Most Aspiring Creators and Founders Are Building the Wrong Business
Once your side hustle attaches an ROI to each hour of your time, you’ve officially recreated your own rat race.
On a monthly basis, I turn down thousands — maybe tens of thousands — of dollars for a certain type of work I simply refuse to do. It’s the same type of work countless side hustlers, aspiring entrepreneurs, and creatives are throwing themselves into, unaware of the dangerous trap ahead. If you’re an early-stage entrepreneur, creator, or full-time freelancer who’s thrown yourself all into this potentially lucrative service, this may be the wake-up call you never knew you needed.
Be careful what you charge for
When we make the decision to start a side hustle, leave a job, or attempt or invest in a new skill or hopeful business venture, we’re driven by different reasons.
- Money: Some — probably most — of us are somewhat financially motivated. We want something to pad our pockets or out-earn or replace our 9 to 5s.
- Lifestyle: Many creatives, solopreneurs, side hustlers, and freelancers are attracted to the freedom of setting our own schedule, and working when, how, and where we please. All valid pursuits.
- Passion: A lot of people aspire to turn their passion, talent, skill, interest, or hobby into a lucrative venture they actually like. In other words, they want to derive fulfillment out of their moneymaker, rather than sign up for a meaningless clock-punching gig to pay the bills.
Sometimes, however, we’re driven by something else: Desperation. I’ve been there. Years ago, working on Wall Street, I had seen a slaughtering of ambush layoffs, from a 24-year-old fired for his tone in an email to a VP shunned because his industry took a nosedive. The next day, both were out. That environment can make anyone feel less than secure, and the idea of getting the you-know-what out of there became more appealing. So, I quit.

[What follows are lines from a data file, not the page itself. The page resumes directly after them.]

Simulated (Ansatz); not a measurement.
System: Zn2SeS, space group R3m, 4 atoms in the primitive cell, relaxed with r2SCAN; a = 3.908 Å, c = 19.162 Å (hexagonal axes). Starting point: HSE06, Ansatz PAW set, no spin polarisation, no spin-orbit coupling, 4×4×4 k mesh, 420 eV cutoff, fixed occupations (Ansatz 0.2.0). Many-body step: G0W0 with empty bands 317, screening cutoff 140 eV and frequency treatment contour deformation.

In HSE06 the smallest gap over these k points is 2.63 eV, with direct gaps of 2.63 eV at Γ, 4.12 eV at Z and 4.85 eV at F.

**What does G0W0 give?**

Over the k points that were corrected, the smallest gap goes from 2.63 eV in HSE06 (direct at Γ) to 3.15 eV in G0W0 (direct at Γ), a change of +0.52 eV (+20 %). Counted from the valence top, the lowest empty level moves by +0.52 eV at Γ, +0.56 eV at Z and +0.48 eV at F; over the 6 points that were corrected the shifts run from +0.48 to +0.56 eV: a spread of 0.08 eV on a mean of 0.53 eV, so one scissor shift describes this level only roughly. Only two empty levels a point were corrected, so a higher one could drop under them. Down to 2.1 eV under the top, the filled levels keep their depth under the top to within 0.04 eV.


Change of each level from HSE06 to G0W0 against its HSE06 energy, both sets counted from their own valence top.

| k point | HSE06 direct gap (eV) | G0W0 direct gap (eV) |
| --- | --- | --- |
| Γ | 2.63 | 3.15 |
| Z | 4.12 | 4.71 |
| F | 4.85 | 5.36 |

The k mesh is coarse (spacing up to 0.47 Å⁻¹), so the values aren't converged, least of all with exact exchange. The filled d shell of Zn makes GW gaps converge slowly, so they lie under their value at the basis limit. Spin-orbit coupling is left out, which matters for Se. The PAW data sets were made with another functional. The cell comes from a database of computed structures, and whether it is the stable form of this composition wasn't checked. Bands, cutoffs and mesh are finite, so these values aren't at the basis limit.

However, quitting out of desperation can lead the recently self-employed to slip into a new dangerous addiction: Trading dollars for hours through client work, building other people’s businesses instead of their own.
A few years into my entrepreneurial journey — after a couple very expensive failures — I was approached by someone interested in retaining me for a financial project. This wasn’t just a financial project; it was a massive financial and tax-related headache — and one I never should have accepted.
Unfortunately, as a “freelancer”, entrepreneur, or self-employed person, it’s easy to feel like every client offer is a money grab we can’t afford not to take. I’m here to dispute and debunk that line of thinking altogether. In fact, I posit that prioritizing lucrative client work can be the very ceiling on your success, fulfillment, and earning potential.
Strangled by your own ROI
I’m fortunate to have built some largely automated businesses that allow me to generate an outsized return on just a few hours of time. There’s a major downside to that: Knowing just how much money my time can generate per hour attributes a specific ROI to each hour or minute I spend. Thus, that ROI automatically dictates whether a new activity is a good or bad use of my time.
Let’s say one venture I run generates $5k per hour I spend. If that’s the case, how in the world can I justify learning a new skill, taking on a new project, or allocating any considerable time to a venture that generates a lower return?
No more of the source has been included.